But With A “Duty of Care”?

Picture a group of people who believe that they know right from wrong taking books from a library and throwing them onto a bonfire to burn them. There will still be plenty of volumes remaining when they’re done, as the books can be found in libraries and private hands elsewhere, but the ones within their reach are burned. They have not, and cannot, eradicate the offending book from the face of the earth, but they have burned books.

Is this not book burning? Obviously it is, and the fact that this performative act of condemnation didn’t result in the books’ total destruction doesn’t make the act of burning books any less a book burning. Perhaps they’re right, that the books are bad, evil even, and conveys ideas that are horrible and, at least in their minds, should not exist. Perhaps it’s not so much the ideas in the books, but the author who is so despised that his books should never see daylight. Does this make book burning any better?

Not too long ago, the employees of Netflix took to the street because they hated a comedian, Dave Chappelle, who made observations about people that they found reprehensible. How dare their company show his work? He was a heretic, a danger to their sensibilities, and it was their duty to take action to silence him and his work.

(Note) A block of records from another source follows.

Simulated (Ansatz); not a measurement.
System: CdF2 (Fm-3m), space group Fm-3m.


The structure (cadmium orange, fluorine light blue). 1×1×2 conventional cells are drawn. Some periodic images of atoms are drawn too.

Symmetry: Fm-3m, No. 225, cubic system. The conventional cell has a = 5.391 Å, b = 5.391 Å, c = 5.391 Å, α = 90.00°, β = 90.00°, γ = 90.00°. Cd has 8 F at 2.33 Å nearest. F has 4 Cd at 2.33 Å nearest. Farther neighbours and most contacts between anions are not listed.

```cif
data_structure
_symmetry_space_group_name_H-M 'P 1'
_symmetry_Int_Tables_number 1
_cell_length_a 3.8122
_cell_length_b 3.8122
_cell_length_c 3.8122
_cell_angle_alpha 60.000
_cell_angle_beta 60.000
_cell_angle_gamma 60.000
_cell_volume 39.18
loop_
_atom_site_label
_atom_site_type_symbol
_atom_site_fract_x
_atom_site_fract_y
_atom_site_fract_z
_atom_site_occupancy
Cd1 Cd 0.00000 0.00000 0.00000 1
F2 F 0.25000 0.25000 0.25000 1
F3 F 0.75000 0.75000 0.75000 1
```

The book publisher Penguin Random House agreed to publish a book by Supreme Court Associate Justice Amy Coney Barrett. Its employees, and others in the “literay” field, disapproved because of Barrett’s decision in Dobbs and decided to proffer an open letter to express their views.

As members of the writing, publishing, and broader literary community of the United States, we care deeply about freedom of speech. We also believe it is imperative that publishers uphold their dedication to freedom of speech with a duty of care.

Is there such a thing as free speech “with a duty of care”?

This is not just a book that we disagree with, and we are not calling for censorship. Many of us work daily with books we find disagreeable to our personal politics. Rather, this is a case where a corporation has privately funded the destruction of human rights with obscene profits. Coney Barrett is free to say as she wishes, but Penguin Random House must decide whether to fund her position at the expense of human rights in order to inflate its bottom line, or to truly stand behind the values it proudly espouses to hold.

Is this censorship? The argument is that someone will publish Justice Barrett’s book, so whatever the outcome of this open letter demanding that the publisher not be the prestigious Random House, it’s not as if her book will never be published, never see the light of day, never be available to be read should someone care to do so. How could this be censorship if the book will eventually come to be? But why does it have to be Random House that publishes it when Random House is a publisher that espouses values of human rights and this author was part of a wing of the Supreme Court that took them away?

We the undersigned have made the decision to stand by our duty of care while upholding freedom of speech. We cannot stand idly by while our industry misuses free speech to destroy our rights.

Every censor, every book burner, believes they are doing so for the greater good. At least their flavor of it. They do not condemn the ideas in the book, as they have no clue what the book will say as yet. But they do condemn the author for having performed her function as a justice in a way that produced an outcome with which they disagreed. Would “their” industry destroy “their” rights by publishing a book?

Perhaps there are lines that can be universally agreed should never be crossed. But this appears to be nothing more than punishing an author for doing something with which a group of employees and others in the “industry” disapprove. They could instead choose not to buy the book. The could tell other people not to buy the book. Just as they could have not watched Dave Chappelle and told others not to watch him either.

Calling it a “duty of care” is much like journalists who eschew facts that conflict with their narrative and omit the offending details or massage them in such a way as to create a false impression that leaves their readers with no choice but to reach what they deem to be the correct conclusion. They call this “moral clarity,” assigning to themselves the lofty position of moral arbiter for the rest of us.

The signatories of the letter, like the Netflix employees, similarly take the position of being the arbiters of “care,” calling it their duty to make sure that others, whether it’s us groundlings or the evil Justice Barrett, aren’t allowed to make the grievous mistake of seeing or hearing from the unworthy or hated.

It’s unlikely that I would be interested in reading love poems by Pol Pot, and I likely wouldn’t lose much sleep if no publisher wanted to make a book of them. But as warm and fuzzy as “duty of care” may sound, like preventing kittens from being inadvertently run over by speeding cars, there can be no free speech if it becomes subject to the populists’ notion of “duty of care.” Not for books in libraries about gay families. Not for a politically incorrect comedian. Not for a Supreme Court justice who sided against abortion in a decision.

No, it’s unlikely that the call for Random House to not publish Barrett’s book will mean that her book will not get published. But it’s no less censorship once the decision to publish has been made than burning books knowing that there will still be copies elsewhere is any less book burning. More importantly, each of us can be our own moral arbiter, and we don’t need the genius of the woke mob to exercise their “duty of care” to save us from whomever they decide is too evil for us to read.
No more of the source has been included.